WaPo’s Comfort Women Ad

http://ampontan.wordpress.com/2007/06/15/wapos-comfort-women-ad/


Posted by ampontan on Friday, June 15, 2007

GI Korea is reporting on his ROK Drop blog that a group of “Japanese lawmakers” has taken out a full-page ad in the Washington Post stating that “no historical document has ever been found” proving the direct involvement of the Japanese government and military in conscripting comfort women.

Reader Infimum tipped us off that Occidentalism has a large copy of the full page ad itself, with the names of those signing it, here. It’s still a little difficult to read, but you can probably find ways to magnify it. Of interest is that several members of the primary opposition group, the Democratic Party of Japan, also endorsed it. Another prominent name on the document is that of Yoshiko Sakurai, a journalist who was the main anchor on Kyo no Dekigoto, a national news program that ran at roughly 11:00 p.m. for more than 50 years until September last year.

Of even greater interest is that the ad provides the URL for a 20-page article (.pdf file) by Prof. Ikuhiko Hata titled No Organized or Forced Recruitment.
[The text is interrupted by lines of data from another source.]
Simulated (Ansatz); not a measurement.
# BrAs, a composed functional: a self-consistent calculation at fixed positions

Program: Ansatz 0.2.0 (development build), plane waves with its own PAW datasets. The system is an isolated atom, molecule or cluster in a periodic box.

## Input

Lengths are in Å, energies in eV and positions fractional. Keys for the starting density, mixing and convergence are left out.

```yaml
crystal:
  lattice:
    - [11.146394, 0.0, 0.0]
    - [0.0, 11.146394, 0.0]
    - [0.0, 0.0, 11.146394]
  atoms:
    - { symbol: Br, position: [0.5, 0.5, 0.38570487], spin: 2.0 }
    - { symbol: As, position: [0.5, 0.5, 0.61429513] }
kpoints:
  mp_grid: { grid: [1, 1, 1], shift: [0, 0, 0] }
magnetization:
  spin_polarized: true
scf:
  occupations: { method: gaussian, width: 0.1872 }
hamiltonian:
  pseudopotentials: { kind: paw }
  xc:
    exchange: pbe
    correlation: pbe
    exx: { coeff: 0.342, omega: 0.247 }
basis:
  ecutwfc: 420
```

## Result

This is worth reading for anyone who has an open mind on the issue. It reveals, for example, that Mike Honda, the sponsor of the House resolution, was also instrumental in the passage of the Hayden Act in the California state legislature. This act allowed parties to sue Japanese companies for “war crimes” a half-century after the fact, demonstrating that the state remains a fount of unctuous and self-righteous political vapidity. The Supreme Court mercifully struck it down as unconstitutional.

Prof. Hata also references the six (!) contradictory stories given by Lee Yong-soo, one of the three former comfort women who gave testimony to the House subcommittee. Two were Korean; neither were coerced by the Japanese. The third was a Dutch national from Indonesia, and Hata reports that a Japanese officer shut down the brothel and freed the women when he discovered its existence. Also, a Dutch military court tried and convicted 11 people in connection with the incident, executing one. Hata uses this incident to demonstrate that the Japanese military did not countenance coercion as a policy, and that the matter in question was legally dealt with years ago.

Commentary

I agree with GIK when he says the ad is not going to change anyone’s mind; the time for this sort of action was when the issue first erupted a few months ago. He also makes a point I’ve made several times here and elsewhere over the past couple of years, not only about the comfort women in particular, but the war in general:

Prime Minister Abe could apologize for everything from the comfort women issue and the Nanjing Massacre to the Hideyoshi invasions of Korea starting in 1592 and the Japanese piracy of Shilla and Tang dynasty shipping even before then, followed by committing seppuku on top of Namsan mountain in Seoul…and it would still not be enough for these governments because (the issue) provides them with a great domestic political weapon to disguise their own…failures by encouraging anti-Japanese sentiment.

On the other hand, I disagree partly with his proposed solution: a speech by Prime Minister Abe.

…(t)o atone for its past sins, (Japan) would become a champion of women’s rights, beginning with the plight of modern day sexual slavery of North Korean women in China that both the South Korean and Chinese governments choose to ignore. Then announce that Japan would…start accepting North Korean defectors into Japan and become an outspoken advocate of NK defectors, unlike South Korea.

This isn’t a bad idea on the face of it, but one problem with the suggestion is that it would perpetuate the false concept of “women’s rights”. There is no such thing as “women’s rights” or “children’s rights” or “gay rights”, or anything of the sort. Rights are absolute; it is not possible for any group to have its own exclusive collection. An examination of the rights claimed as exclusive would reveal that they either are the same rights possessed by everyone else, or else not really rights at all.

Another problem is that the speech would likely be ignored. Most of the world’s media (which is the real audience here) already overlooks the whaling carried out by such countries as Norway and Iceland to concentrate on Japan’s fleet, for example. In the same way, those in the civil rights profession in the West tend to ignore the contemporary slave trade still conducted in Africa, with other Africans or Arabs as the slaveholders.

Besides, the motivation of the people such a speech would rebut has little, if anything, to do with the surviving comfort women themselves. It was concisely described by Thomas Sowell in the subtitle of his book, The Vision of the Anointed: “Self-Congratulation as a Basis for Social Policy”

The real motivation is to see themselves as superior people. This requires inferior, “bad”, non-progressive people to whom they can be favorably compared. It also affords the anointed a turn on the public stage to demonstrate their superiority.

You think not? Pick up any newspaper?you’ll find dozens of examples, none of which has anything to do with comfort women.